By Karolin Schaps
LONDON (Reuters) – Oil prices fell on Wednesday after a rise in weekly U.S. crude inventories fed into bearish sentiment about the deepening global supply glut that has brought oil prices close to 12-year lows.
Brent crude (LCOc1), the global benchmark, was down 37 cents at $ 30.49 a barrel at 1538 GMT. U.S. West Texas Intermediate crude (WTI) (CLc1) was down 30 cents at $ 30.13 a barrel. Both contracts saw intra-day highs of more than $ 1 above Tuesday’s closing price on upbeat Chinese economic data earlier in the session.

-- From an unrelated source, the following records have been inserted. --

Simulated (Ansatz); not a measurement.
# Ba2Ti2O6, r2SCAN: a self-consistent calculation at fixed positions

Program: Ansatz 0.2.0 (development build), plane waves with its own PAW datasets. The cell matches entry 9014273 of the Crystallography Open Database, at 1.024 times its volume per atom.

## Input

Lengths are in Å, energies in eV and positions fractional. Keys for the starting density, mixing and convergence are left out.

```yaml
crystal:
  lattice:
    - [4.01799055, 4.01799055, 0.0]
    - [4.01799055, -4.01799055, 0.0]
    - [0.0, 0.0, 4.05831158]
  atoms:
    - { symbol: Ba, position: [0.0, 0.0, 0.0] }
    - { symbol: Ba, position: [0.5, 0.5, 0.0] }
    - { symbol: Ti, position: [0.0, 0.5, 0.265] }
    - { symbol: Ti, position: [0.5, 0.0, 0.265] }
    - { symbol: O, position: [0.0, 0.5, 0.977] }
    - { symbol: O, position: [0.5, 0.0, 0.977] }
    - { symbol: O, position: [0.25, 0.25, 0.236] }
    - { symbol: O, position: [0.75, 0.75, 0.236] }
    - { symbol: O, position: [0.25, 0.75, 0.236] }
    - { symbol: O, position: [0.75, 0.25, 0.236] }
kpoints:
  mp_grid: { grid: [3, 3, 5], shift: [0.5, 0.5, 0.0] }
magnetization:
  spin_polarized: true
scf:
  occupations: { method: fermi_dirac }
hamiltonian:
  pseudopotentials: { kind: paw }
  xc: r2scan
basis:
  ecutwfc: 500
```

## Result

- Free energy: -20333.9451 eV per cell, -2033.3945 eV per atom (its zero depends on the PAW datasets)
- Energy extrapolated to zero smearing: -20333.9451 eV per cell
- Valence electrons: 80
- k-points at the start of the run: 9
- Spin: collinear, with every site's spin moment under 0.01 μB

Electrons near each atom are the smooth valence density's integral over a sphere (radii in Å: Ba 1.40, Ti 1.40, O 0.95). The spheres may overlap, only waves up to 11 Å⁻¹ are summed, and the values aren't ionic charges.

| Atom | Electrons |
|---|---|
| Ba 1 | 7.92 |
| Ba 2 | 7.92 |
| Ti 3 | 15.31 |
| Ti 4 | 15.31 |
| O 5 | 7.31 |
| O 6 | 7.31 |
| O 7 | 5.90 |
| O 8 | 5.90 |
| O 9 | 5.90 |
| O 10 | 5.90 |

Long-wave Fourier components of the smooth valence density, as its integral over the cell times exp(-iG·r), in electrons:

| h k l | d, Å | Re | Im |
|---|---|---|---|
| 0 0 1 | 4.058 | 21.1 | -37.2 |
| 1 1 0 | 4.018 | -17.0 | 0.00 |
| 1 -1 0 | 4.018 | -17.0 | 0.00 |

“Overall, it’s a bearish report. I think today’s inventory report is all about products… The long awaited massive decline in crude production is not starting again,” said Dominic Chirichella, senior partner at Energy Management Institute in New York.
U.S. crude inventories rose by 234,000 barrels in the last week, compared with analysts’ expectations for an increase of 2.5 million barrels, according to the government’s Energy Information Administration.
Analysts at Morgan Stanley warned on Wednesday that a rise in demand for crude could be lower than previously expected.
“Any slowing in the rate of demand growth could delay the timing of rebalancing and ultimately a price recovery,” they said in a research note.
The potential for the calling of an emergency OPEC meeting also weakened on Wednesday when Iran’s oil minister was quoted as saying he had not received any request for such a gathering.
Nigeria’s oil minister said on Tuesday that a “couple” of OPEC members had asked for an emergency meeting.
Days ahead of the expected implementation of a landmark nuclear accord between Tehran and world powers, Iran briefly detained a group of U.S. sailors after they entered Iranian waters.
Iran released the sailors on Wednesday after holding them overnight, determining they had entered Iranian waters by mistake.